An introduction to markup

2. What are markup languages?

Markup languages are ways of annotating an electronic document. Usually markup will either specify how something should be displayed or what something means. The origin of the term is in typesetting, where proofs were marked up with instructions about their visual appearance, but the term then broadened to include the semantic perspective that we’re interested in here.
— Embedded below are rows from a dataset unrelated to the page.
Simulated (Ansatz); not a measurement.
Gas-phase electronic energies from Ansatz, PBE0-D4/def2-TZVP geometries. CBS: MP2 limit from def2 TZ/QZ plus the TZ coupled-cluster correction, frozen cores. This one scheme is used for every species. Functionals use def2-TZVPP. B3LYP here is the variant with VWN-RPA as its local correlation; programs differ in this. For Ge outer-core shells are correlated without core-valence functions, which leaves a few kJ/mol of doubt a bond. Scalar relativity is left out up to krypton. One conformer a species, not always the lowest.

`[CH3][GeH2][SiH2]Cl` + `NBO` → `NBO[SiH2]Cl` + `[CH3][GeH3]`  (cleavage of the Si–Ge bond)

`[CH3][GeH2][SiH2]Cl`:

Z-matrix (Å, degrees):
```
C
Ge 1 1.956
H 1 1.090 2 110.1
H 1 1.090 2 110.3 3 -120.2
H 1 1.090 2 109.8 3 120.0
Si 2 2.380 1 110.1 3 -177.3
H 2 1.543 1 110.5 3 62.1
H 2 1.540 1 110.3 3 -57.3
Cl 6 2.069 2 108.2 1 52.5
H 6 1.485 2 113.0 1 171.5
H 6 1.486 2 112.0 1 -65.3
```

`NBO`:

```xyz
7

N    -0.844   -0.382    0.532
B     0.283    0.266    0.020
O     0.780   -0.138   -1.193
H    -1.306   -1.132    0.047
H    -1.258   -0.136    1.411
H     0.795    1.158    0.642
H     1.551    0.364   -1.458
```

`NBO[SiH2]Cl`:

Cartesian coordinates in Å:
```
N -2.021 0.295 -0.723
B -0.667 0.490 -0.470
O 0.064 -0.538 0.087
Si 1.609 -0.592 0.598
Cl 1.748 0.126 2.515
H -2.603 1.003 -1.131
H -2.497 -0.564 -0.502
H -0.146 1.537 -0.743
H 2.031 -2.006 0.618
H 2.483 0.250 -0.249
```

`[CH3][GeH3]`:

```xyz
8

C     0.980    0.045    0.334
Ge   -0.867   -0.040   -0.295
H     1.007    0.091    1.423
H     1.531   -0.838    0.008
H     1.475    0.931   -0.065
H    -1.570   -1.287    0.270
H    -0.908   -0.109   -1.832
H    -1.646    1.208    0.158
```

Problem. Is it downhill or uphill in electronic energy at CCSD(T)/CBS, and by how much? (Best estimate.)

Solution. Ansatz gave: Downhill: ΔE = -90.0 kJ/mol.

The names of the most popular languages usually end with Markup Language and so are abbreviated as something-ML: for example,

  • HTML – Hypertext Markup Language
  • KML – Keyhole Markup Language
  • MathML – Mathematical Markup Language
  • SGML – Standard Generalized Markup Language
  • XHTML – eXtensible Hypertext Markup Language
  • XML – eXtensible Markup Language

In this course we are going to concentrate on XML because, as its name suggests, it is extensible: that means that you can adapt it to your own needs and focus when marking up texts. Although the list above may look a bit intimidating, actually if you learn XML you will be well equipped to tackle the others (they are all based on SGML, so there are strong family resemblances).

HTML is the most well-known markup language on the list and it is also the most forgiving. However, it has a limited number of basic elements, so we’ll use it as a gentle introduction to XML. You may be confident with HTML already – feel free to skip the rest of this handbook if so (although take a quick look at section 3.5 as we will be returning to the sample text later in this module).